One of the glories of Arizona — citrus season — has begun, I’m happy to see. Citrus has traditionally been one of the Five Cs of Arizona, along with cattle, cotton, copper and climate. I grew up enjoying an Arizona-grown orange from the toe of my Christmas stocking before we opened gifts.
While office break rooms will soon have piles of citrus fruit free for the taking, the big benefit to the season, in my opinion, is the opportunity to make citrus butters.
Some people call this stuff “curd,” as in lemon curd, lime curd, orange curd and so on. As a former cheesemaker, though, I find that usage misleading — something typically needs renneting to form a curd, and of course these citrus butters use no rennet in their preparation. Instead, I think of their silky texture and smooth consistency, and butter seems to be the right word to me.

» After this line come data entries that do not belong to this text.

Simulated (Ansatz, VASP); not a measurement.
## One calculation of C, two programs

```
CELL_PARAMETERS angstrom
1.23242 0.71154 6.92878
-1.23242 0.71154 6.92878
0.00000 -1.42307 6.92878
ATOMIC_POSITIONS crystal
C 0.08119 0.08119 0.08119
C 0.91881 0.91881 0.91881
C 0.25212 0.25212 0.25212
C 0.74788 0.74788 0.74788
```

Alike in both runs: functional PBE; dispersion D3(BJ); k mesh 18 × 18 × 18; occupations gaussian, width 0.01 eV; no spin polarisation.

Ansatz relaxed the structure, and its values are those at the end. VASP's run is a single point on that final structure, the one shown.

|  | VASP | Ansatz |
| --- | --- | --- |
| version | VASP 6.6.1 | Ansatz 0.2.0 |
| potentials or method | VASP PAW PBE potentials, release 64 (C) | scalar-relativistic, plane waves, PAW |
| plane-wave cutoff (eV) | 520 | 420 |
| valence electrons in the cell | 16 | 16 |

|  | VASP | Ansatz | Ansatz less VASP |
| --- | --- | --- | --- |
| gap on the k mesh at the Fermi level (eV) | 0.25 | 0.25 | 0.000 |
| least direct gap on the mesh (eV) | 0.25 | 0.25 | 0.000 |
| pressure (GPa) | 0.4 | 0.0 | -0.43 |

Whatever you call it, citrus butter is a handy thing to have about. Certainly, it’s great on toast or English muffins or biscuits, which is how I generally eat it. It’s also a marvelous filling for cakes or spread atop cookies. I’ve also sandwiched sugar cookies with a little citrus butter between them — like an Oreo, sort of, but far more satisfying.
You can make citrus butter from regular lemons, but the smaller Meyer lemons make marvelous butter. Orange butter is good, but blood orange butter is even better. Grapefruit butter is superb, and using ruby grapefruit gives the butter an unusual color and flavor. Kumquats, clementines, tangerines, tangelos — all can be used, and each will contribute the taste of the sun and the Arizona landscape where they grew.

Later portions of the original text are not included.